Sidney McCrory

Sidney Jackson McCrory (July 27, 1911 – February 27, 1985)[1] was the Louisiana Commissioner of Agriculture and Forestry from 1956 to 1960 during the final term of his political ally, Governor Earl Long.

He was also a key organizer in 1960 for the John F. Kennedy/Lyndon B. Johnson ticket, which handily carried Louisiana's then ten electoral votes.

[2] McCrory was one of six children born in the village of Hope Villa on Bayou Manchac in Ascension Parish near Baton Rouge to the former Estelle Buffington Buillon and Cecil C. McCrory (1880-1944), a cotton farmer and a graduate of Louisiana State University with degrees in both mechanical and electrical engineering.

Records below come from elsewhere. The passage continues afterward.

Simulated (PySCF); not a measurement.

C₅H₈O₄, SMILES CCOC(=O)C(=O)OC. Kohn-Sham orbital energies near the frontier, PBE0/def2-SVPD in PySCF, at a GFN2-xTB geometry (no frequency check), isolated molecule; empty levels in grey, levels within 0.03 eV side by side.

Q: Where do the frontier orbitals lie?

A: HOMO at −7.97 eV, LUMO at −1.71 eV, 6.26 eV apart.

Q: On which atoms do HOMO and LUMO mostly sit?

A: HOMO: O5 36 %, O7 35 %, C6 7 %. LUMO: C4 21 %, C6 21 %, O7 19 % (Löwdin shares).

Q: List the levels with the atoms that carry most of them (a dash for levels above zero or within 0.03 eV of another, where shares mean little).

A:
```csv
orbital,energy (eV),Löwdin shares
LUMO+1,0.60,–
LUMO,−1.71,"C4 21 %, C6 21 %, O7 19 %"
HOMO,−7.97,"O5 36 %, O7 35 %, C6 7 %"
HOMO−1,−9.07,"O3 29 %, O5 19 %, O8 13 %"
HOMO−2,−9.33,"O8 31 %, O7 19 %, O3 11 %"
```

Cecil McCrory served as adjutant general of the Louisiana National Guard, which he worked to reorganize during the administration of Governor Ruffin G. Pleasant from 1916 to 1920.

[3] Sidney McCrory, whose middle name "Jackson" comes from his paternal grandfather, finished LSU with a degree in entomology.

[4] One of McCrory's sisters, Cherrie Claire, married J. L. Iles, who during World War II was stationed in the Solomon Islands, where he was for a time a roommate of John F. Kennedy.

Their friendship continued after the war when both attended for several years the annual reunion of their military group in New York City.

[2] Sidney McCrory unseated the one-term commissioner, Dave L. Pearce of West Carroll Parish in northeastern Louisiana, in the primary election held on January 17, 1956.

Pearce, a former member of both houses of the Louisiana Legislature, first ran for agriculture commissioner in 1948 on the intraparty ticket of former Governor Sam Houston Jones of Lake Charles.